The Siamese is perhaps the most recognizable of all purebred domestic breeds. It has been treasured for centuries because of its winning personality and beautiful, exotic, aristocratic physical characteristics. These are slender, graceful cats with finely-chiseled muzzles, elegant necks and long, svelte bodies. Their hind legs are noticeably longer than their front legs, and their paws are small and oval-shaped. The tail of the Siamese is long, quite slender and tapered and must have no trace of a kink. This is a very fine-boned, refined animal that should exude breed type in appearance and confidence in attitude. They have been described as "living art," with their combination of great beauty with acute intelligence, sociable curiosity and loving nature.
Most breed fanciers and authorities prefer a great deal of contrast between a lighter body color and darker but matching points. The deeper and more intense that the blue eye color is, the better.
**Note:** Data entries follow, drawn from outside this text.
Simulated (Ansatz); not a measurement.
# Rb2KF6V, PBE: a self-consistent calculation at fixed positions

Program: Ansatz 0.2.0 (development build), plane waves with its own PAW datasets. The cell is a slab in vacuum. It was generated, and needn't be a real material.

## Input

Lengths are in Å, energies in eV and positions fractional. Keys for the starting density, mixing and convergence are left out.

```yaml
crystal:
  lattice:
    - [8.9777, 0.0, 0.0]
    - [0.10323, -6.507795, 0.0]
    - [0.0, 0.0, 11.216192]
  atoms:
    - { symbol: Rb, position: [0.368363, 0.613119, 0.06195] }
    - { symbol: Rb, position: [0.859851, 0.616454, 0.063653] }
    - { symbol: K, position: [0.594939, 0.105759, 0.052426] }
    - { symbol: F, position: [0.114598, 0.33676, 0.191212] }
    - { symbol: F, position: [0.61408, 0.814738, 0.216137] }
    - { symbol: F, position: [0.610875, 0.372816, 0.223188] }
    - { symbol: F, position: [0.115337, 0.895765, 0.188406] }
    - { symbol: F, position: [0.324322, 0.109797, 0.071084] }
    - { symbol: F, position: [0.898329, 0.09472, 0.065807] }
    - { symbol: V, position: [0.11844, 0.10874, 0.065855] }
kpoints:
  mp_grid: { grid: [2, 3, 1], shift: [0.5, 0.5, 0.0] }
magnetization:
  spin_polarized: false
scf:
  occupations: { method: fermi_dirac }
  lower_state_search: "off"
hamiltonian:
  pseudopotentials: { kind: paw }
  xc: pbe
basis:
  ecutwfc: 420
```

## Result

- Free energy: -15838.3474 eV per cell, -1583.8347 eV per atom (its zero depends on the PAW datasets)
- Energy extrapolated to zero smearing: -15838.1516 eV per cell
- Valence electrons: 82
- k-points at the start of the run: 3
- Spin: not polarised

Siamese cats were described by a German explorer, Peter Simon Pallas, as early as 1793. This was one of the very first domestic breeds exported from Asia to Europe. The first breeding pair reportedly reached England in the 1870s or 1880s, as a gift from Siam to the English ambassador. They were seen in British cat shows almost immediately thereafter, although some experts believe that they made their debut in Europe in 1871 at the Crystal Palace Cat Show in London. Other Siamese were gifted by the Royal Court of Siam to British and American diplomats around the end of the nineteenth century, and they were seen in American cat shows in the very early part of the twentieth century. Some reports suggest that the first Siamese came to America in 1879, as a gift to the wife of President Rutherford Hayes from the US Consul in Bangkok. The early examples of this breed were much stockier and had rounder heads and faces than today's Siamese. They were referred to as Traditional Siamese, Apple Heads, Opals or Thai Siamese and had much smaller ears, a pronounced squint and often a kinked tail.
The Seal Point is the most traditional color of the Siamese, first reportedly seen in Europe in the 1880s. It is also the darkest in terms of body color. The first Lilac Point Siamese may have been a cat exhibited in 1896 in Britain that was described as being "not quite blue," and therefore was disqualified from finishing the competition. The traditional Blue Point Siamese began to acquire a strong following among cat fanciers in the 1930s, which continues to this day. The Red Colorpoint Shorthair caused some controversy when it was first exhibited at cat shows in Great Britain in 1934, because they did not conform to a traditional or even recognized Siamese coloration. Chocolate Point Siamese were not recognized fully in the show ring until sometime in the 1950s. The Lilac Point was recognized around 1955. The Seal Lynx Point reportedly occurred from an accidental breeding of a Seal Point female in 1960, which resulted in one kitten from the litter having tabby markings. Lynx Point Siamese were recognized in Britain in 1966.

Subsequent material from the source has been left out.